TC3 → Stan Brown → Statistics → HT Steps
revised 30 Mar 2013 (What’s New?)

Hypothesis Tests: Six Steps (Plus One)

Copyright © 2010–2013 by Stan Brown, Oak Road Systems

See also: Inferential Statistics: Basic Cases and Top 10 Mistakes of Hypothesis Tests

Advice: Always number your steps. That helps others find the key features of your test, and it helps you to make sure you don’t forget any steps.

The name I give to each step is just a convenient reference. Write down the step numbers, not these step names, when doing your hypothesis test.

1. Hypotheses

Always state them in symbols. When it’s helpful, particularly for two-population tests, state them in English as well.

H0 and H1, the null hypothesis and the alternative hypothesis, are always identical except for the relational symbol. Case 0 through 3 hypotheses will always look like one of these three possibilities:

H0: (parameter) = (number)
H1: (parameter) < (number)
H0: (parameter) = (number)
H1: (parameter) ≠ (number)
H0: (parameter) = (number)
H1: (parameter) > (number)

(parameter) is μ or μd for numeric data, p for binomial data. Use the right one! (For Case 3, the parameter is μd and you must define d before writing the hypotheses.)

The ≠ test is called a two-tailed test because it tests for a difference in either direction, above or below; the others are one-tailed tests. See One-Tailed or Two-Tailed Hypothesis Test? for help deciding whether you need a one-tailed or two-tailed test.

The (number) is what you are testing for — the claim. Never use sample data here!
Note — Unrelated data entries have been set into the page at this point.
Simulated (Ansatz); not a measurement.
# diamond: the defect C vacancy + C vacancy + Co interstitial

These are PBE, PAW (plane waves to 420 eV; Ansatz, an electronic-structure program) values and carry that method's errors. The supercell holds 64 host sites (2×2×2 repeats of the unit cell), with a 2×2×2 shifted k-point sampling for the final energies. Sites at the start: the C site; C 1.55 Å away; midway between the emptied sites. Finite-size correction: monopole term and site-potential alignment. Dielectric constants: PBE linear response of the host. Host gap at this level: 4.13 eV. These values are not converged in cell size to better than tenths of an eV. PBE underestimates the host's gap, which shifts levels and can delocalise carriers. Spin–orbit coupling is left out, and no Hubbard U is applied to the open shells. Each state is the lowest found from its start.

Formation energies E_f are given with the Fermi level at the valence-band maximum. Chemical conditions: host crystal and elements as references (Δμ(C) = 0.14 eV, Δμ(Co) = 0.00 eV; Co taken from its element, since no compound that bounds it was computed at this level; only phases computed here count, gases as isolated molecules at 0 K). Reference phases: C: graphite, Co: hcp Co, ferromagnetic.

Example: Suppose management claims that the average deposit is $200 with standard deviation $45, and your random sample of 100 deposits has a mean of $189.56. Here are your hypotheses:

(1)

H0: μ = 200, management’s claim is correct

H1: μ ≠ 200, management’s claim is wrong

(This example will continue through the other steps.)

Notice that the words add something; they’ll be helpful when you come to write your conclusion in Step 6. If all you said in words was “the mean is not 200”, that wouldn’t be helpful enough to be worth the ink it takes.

For Cases 4 and 5, you compare parameters of two populations:

Case 4 (numeric data): Define Population 1 and Population 2, then
H0: μ1 = μ2
H1: μ1 < μ2
H0: μ1 = μ2
H1: μ1 ≠ μ2
H0: μ1 = μ2
H1: μ1 > μ2
Case 5 (binomial data): Define Population 1 and Population 2, then
H0: p1 = p2
H1: p1 < p2
H0: p1 = p2
H1: p1 ≠ p2
H0: p1 = p2
H1: p1 > p2

For Cases 6 and 7, there are no parameters and you give H0 and H1 in words. Case 6 hypotheses are something like

H0: The (state the model) model is good

H1: The model is bad

For Case 7, which tests the statistical significance of a two-way table, the hypotheses vary more, but one common formulation is

H0: (row variable) is independent of (column variable)

H1: (row variable) is not independent of (column variable)

However it’s phrased, H0 is always “nothing special going on here” and H1 is always “something is happening.”

2. Significance Level

State α here. Usually it will be given to you in the problem, but if you have to pick an α yourself then you pick lower α when the consequences of a Type I error are more severe, and you pick higher α when the consequences of a Type I error are less severe.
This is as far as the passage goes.